Christian Opposition to Interracial Marriage Is Still a Problem | Sojourners

Christian Opposition to Interracial Marriage Is Still a Problem

Photo by Andrew Itaga on Unsplash

“I would have a heart attack if my daughter ever brought home a black boy.”

I heard those words a few weeks ago in what began as a normal conversation with an acquaintance. We were chatting about new TV shows airing that night when this person ranted about how the media continues to push “unbiblical” agendas such as interracial marriage.

“There has to be at least one black and white couple in every show now,” they said, oblivious to my mouth hanging wide open in horror. “I mean, if God wanted blacks and whites to be together, then why did he make us different colors?”

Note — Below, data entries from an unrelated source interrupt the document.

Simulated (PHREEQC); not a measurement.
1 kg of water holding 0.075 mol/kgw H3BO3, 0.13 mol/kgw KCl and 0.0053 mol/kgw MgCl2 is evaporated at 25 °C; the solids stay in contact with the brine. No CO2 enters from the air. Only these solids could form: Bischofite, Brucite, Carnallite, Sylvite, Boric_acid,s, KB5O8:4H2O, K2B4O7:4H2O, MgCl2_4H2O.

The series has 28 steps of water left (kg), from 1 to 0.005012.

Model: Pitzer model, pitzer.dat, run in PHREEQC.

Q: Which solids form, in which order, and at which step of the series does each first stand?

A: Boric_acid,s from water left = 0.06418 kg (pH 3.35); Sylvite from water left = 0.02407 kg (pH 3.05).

I had flashbacks to when I was in my early teens and admitted to a friend that one of my celebrity crushes was the Christian rapper, Lecrae. A look of pure disgust crossed over her face as her words dripped over me like poison.

“But, he's black.”

My experiences are not isolated. A little more than a month ago, a Mississippi couple was denied a wedding venue because the groom was black and the bride was white. The venue's owners claimed the couple’s union went against their “Christian beliefs.”

The so-called “Christian” motivations behind such bigoted opinions are deeply embedded in some conservative Christians circles, which cherry-pick parts of the Bible that fit into their personal mold of God. Often, such Christians identify with the “Religious Right.”

The creation of the Religious Right can be traced back to the late 1960s, when public schools were forced to integrate. In response to mandatory integration, conservative white Christians formed new whites-only private schools. In one particular county, Holmes County in Mississippi, the number of white students enrolled in public schools had dropped to zero in the years following the Brown v. Board of Education ruling.

In the spring of 1969, a group of African-American parents sued the Treasury Department on the basis that the private schools should not obtain tax-exempt, “charity” status due to their discriminatory policies. The following year, President Richard Nixon issued a new policy in which the Internal Revenue Service was to deny tax exemptions to all segregated schools in the U.S. under Title VI of the Civil Rights Act.

The ruling on the case upheld the new policy, and white evangelicals were furious. At first, some private Christian schools such as Bob Jones University refused to abide by the policy, using the defense that the Bible mandated segregation. Eventually, the university was legally forced to allow African Americans, but they only admitted married African Americans in order to prevent interracial dating relationships. The IRS stripped the university of its tax-exempt status in 1975.

According to historian Randall Balmer, this was the foundation of the Religious Right. Old habits clearly do die hard.

As people of faith, our blood should boil when we hear people try to say our God is for marriage segregation, because the God of the Bible is one who celebrates diversity and interracial marriage.

Perhaps one of my favorite examples is that of Boaz and Ruth. Ruth came from a pagan Moabite culture, whereas Boaz came from the tribe of Judah. Prior to their union, Ruth was married to a son of Naomi, also from the tribe of Judah. The story of Boaz and Ruth is a beautiful picture of how God led them to one another after the loss of Ruth’s husband, and how cultural differences can be celebrated. Ruth, a Moabite woman, is one of only five women listed in the genealogy of Jesus Christ.

There are other examples. Consider Moses and Zipporah, Esther and King Ahasuerus, Joseph and Asenath - all of which were marriages God ordained and blessed.

The thought of God being “for” one particular group of people (whites) over all others is not found in the Bible, but it is something tightly woven into the tapestry of American history. And consciously, or unconsciously, it’s been passed on to future generations.

One of my college friends, Sydney, admitted to me how Christians challenged the legitimacy of her first relationship with an African-American man.

In one particular instance, a church friend of Sydney’s confronted her and said, “Sydney, I know you are so much better than that. Do you know what black men do? Does God still love you?”

According to Sydney, this judgment and condescending attitude have no place in the heart of a Christian. “You see, you cannot be racist or against interracial relationships and follow Jesus. It just does not work like that,” Sydney said. “God commanded us to love others.”

A Christian risks disobeying the greatest command Jesus gave us by continuing to allow human opinion to taint the waters of their faith. Opposition to interracial relationships may have once been typical behavior among Christians, and I mourn that, but this attitude certainly should not continue.

As people of faith, united in our adoption by Jesus Christ, let us work to build longer tables, not the opposite.